Announcement

Collapse
No announcement yet.
X
  • Filter
  • Time
  • Show
Clear All
new posts

  • Grouped from ungrouped data

    Hi all,

    I have a data set with 2.2m observations (individuals), nested in 28 countries, between 1973-2017. Because of the size of the dataset and complexity of models, running them with the individual data is taking far too long. Fortunately, the outcome is binary, and so it is possible to group the data into unique covariate patterns with no danger to inference, hopefully reducing the data set considerably.

    Unfortunately, I have no idea how to get from ungrouped to grouped data based on these covariate patterns. I actually only have three individual level covariates (age, gender, education), and not sure how the country-level variables can be factored into this. Does anyone have any idea on how to group the data like this?


  • #2
    Code:
    help contract

    Comment


    • #3
      I just generated 2.2 million observations on 4 variables, the dataset came out 44mb (which is nothing) and the estimation of the Probit model took 3.49 seconds (which is not prohibitive).

      This grouping of data was done long time ago when people were doing the calculations on computers occupying whole floors and with punched cards.

      Given that you re not familiar with the technique of aggregation, you should just do your analysis at individual level.

      Comment


      • #4
        Daniel:
        I agree with Joro.
        Given that individuals are nested within countries and your outcome is binary, you can go -melogit.-
        Last edited by Carlo Lazzaro; 10 Dec 2018, 05:40.
        Kind regards,
        Carlo
        (Stata 18.0 SE)

        Comment


        • #5
          Thank you Nick.

          Joro: seems like a bizarre comment to make considering you are not aware of the type of model I am running, and only included 4 variables when I said there were many country level variables. I have, of course, run the models I intend to use which have taken many hours without finishing.

          Comment


          • #6
            Daniel:
            bizarre as they may seem, replies are mostly based on the details providd by the original poster and (often) a bit of a guess-work from the interested readers.
            Kind regards,
            Carlo
            (Stata 18.0 SE)

            Comment


            • #7
              If your model is proving hard to fit, my guess is mostly that it's hard to fit. It would be good if contracting to a smaller dataset solved the problem, but I agree with others that we need more detail on what you're trying to do to add further advice. Usually, when a model won't converge easily you need to backtrack to something much simpler and then build in complications more gradually until you get a sense of which predictor or parameterisation is a difficulty too far.

              Comment


              • #8
                Daniel -

                Let me just add that, if a response seems inappropriate to you, perhaps you need to take the author's good intent as a given and ask yourself why might they have written what they did. The answer in this case is that your question in post #1 lacked detail, as Carlo pointed out.

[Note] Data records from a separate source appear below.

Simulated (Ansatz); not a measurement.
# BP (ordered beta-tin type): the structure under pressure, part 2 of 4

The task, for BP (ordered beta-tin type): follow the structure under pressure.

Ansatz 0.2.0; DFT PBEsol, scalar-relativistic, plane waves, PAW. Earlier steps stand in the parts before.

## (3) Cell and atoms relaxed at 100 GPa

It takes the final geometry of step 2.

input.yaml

                Unfortunately, I have no idea how to get from ungrouped to grouped data based on these covariate patterns. I actually only have three individual level covariates (age, gender, education), and not sure how the country-level variables can be factored into this. Does anyone have any idea on how to group the data like this?
                I'd suggest you revisit the Statalist FAQ linked to from the top of the page, as well as from the Advice on Posting link on the page you used to create your post, noting especially sections 9-12 on how to best pose your question.

                You'll find that Statalist members are reluctant to accept an assertion of a problem and a desired approach to solving it in the absence of supporting information. In general this comes from a reluctance to give a correct answer to an inappropriate question that fails to address the actual problem, thereby sending the recipient of the advice off in a direction that ultimately proves unhelpful in solving the actual problem.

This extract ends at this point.